Where the foxes caper unmolested, the government packs your school lunch and the Ministry Of Silly Walks puts its foot down;
Larry Dewitt, Health and Safety adviser to the circus, believes that wearing clown shoes is "stupid" — especially in light of a Moscow State Circus clown who fell down and hurt his foot. The practice is therefore forbidden.
h/t Peter G.











..whaddabout them long pointy shoes I see some guys wearing.
Is that the 'in' style now? Egad, they look so retarded on the poor blokes.
Whoops, I mean 'mentally depreciative' on the inept male gender.
For Krusty's sake,what's next?
If they only knew who the real clowns where.
About forty years ago, I was walking in downtown Vancouver, and a lady coming out of Woodward's opened her umbrella rather violently due to the rare and unusual rain storm, and almost stuck me in the eye with the pointy end!
I wonder if England has ever enacted legislation to deal with THIS deadly accident-about-to-happen!
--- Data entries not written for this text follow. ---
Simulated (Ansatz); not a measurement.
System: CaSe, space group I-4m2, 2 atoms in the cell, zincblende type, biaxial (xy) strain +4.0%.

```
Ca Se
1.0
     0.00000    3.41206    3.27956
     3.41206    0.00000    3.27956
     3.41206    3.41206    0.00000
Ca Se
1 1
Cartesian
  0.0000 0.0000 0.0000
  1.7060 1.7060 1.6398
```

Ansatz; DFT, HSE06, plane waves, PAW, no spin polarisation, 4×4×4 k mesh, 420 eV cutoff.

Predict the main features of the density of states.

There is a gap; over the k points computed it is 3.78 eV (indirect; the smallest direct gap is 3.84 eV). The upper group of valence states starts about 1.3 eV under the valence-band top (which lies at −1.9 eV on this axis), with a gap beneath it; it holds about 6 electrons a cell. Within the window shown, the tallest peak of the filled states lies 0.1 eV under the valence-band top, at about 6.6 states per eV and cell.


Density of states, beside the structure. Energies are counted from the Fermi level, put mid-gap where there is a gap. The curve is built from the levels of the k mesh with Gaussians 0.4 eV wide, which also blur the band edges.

"Citizens For A Dull Community strike again."
Sad but true.
Left-wing, nanny-state moonbattery once again proves truth is, indeed, stranger than fiction.
What are the politicians going to where?
To be clear, and for the record, according to the Telegraph article linked by the link supra, it is the Moscow State Circus management that is discontinuing Mr. Kashkin's clown shoes, not the government. Clown shoes have not been banned by the government, this is not a matter of the Ministry, it is, as Paul Archer, General Manager for the Moscow State Circus said, a matter of litigation (and more likely, it's a matter of insurance).
Sorry to spoil your enjoyment.
Ranks up there with padding the lamp posts in Brick Lane in London. Estimated 1 in 10 texters walk into the lamposts..slow learners.
Hey, wearing high-heeled, pointy-toed shoes is stupid, too, and can cause women to fall and hurt themselves. Not to mention being very bad for their feet in the first place.
Maybe they oughta forbid such shoes, too.
Vitruvius is correct. The story has nothing whatsoever to do with Britain, except that the circus was there when the injury occurred.
It was the Moscow Circus who told the clown to change his shoes, not the British government.
Tomax7, the long, pointy shoes of which you speak, they're probably the latest fad in silly, extreme left wing "metrosexual" chic. Kind of like the hairstyle in which one gels one's hair up to a point at the top of the head, as if they were a little kid being shampooed and having their picture taken while sporting the same funny look. Sheesh! That awful hairstyle oughta be banned, using the rationale that they could poke somebody's eye out or something by head-butting them...
Why don't cannibals eat clowns?.....They taste funny.
Where is the Monty Python group when you need them?
The Brotherhood of Mimes (local #574) is behind this.
Although this story is laughable, it has a very serious side.
Politicians and government bureaucrats now believe that it is their right and duty to tell citizens how to run their lives in almost every detail.
At one time they were known as "civil servants". Now they are our civil masters.
I caught that too Vit, although it is good for a laugh.
hey, will wearing clown shoes help with my heel spurs?
Seems they might have some extra padding and space which would help to take the preasure off my plantar fascia...
Can't be any worse lookin' than the splint thingy my doctor suggests I wear to relieve the muscle tension...
Does anybody know if OHIP will cover the cost of this neccesary footwear? I assume clown shoes will be goin' cheap over in England soon...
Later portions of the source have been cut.